Let $a < b$ be real numbers and $f:I:=[a,b] \to \mathbb{R}$ continuous and $f$ having a zero in $I$.
How can one prove that $f$ has a smallest zero, meaning that
$$\min M$$
exists for
$$M := \{x \in [a,b]: f(x) = 0\}$$
Can I say that the set $M := \{x \in [a,b]: f(x) = 0\}$ is the inverse image of $\{0\}$, meaning that $f^{-1}(\{0\}) = M$.

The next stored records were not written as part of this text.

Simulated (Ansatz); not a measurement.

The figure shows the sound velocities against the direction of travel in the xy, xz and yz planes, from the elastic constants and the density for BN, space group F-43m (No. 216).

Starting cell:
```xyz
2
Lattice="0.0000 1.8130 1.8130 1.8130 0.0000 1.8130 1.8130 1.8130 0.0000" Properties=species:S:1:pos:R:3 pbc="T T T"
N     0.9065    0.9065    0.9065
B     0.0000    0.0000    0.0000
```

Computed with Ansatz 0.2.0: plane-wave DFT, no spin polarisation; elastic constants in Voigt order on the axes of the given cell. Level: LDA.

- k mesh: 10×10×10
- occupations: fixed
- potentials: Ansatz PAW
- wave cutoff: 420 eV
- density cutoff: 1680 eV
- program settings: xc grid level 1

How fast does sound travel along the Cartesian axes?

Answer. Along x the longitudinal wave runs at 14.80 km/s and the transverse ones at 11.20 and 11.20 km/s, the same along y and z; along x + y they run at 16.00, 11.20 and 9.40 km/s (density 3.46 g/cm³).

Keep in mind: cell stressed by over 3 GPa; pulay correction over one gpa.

$\{0\}$ is a closed set. Since $f$ is continuous, its inverse image $M$ is closed. In closed sets it holds that $\partial M \in M$, therefore $\min M = \inf M$, so a minimum exists in $M$ (and $M$ was the set of zeros in $f$)
Is that correct?
Expanding slightly on the comment above, because $f^{-1}(\{0\})=M$ is closed, we conclude that $\partial M\subseteq M$. It is important to note that the boundary of a set is itself a set so that $\partial M\in M$ does not really make sense. However, it is true that a closed set contains its boundary points. In particular, because we are working in $\mathbb{R}$, as you say $\inf M= \min M$. As pointed out in the comment above, $\inf M\ge a$ because $a\le x$ for all $x\in M$. So $\inf M \in \mathbb{R}$. Hence $\min M$ exists.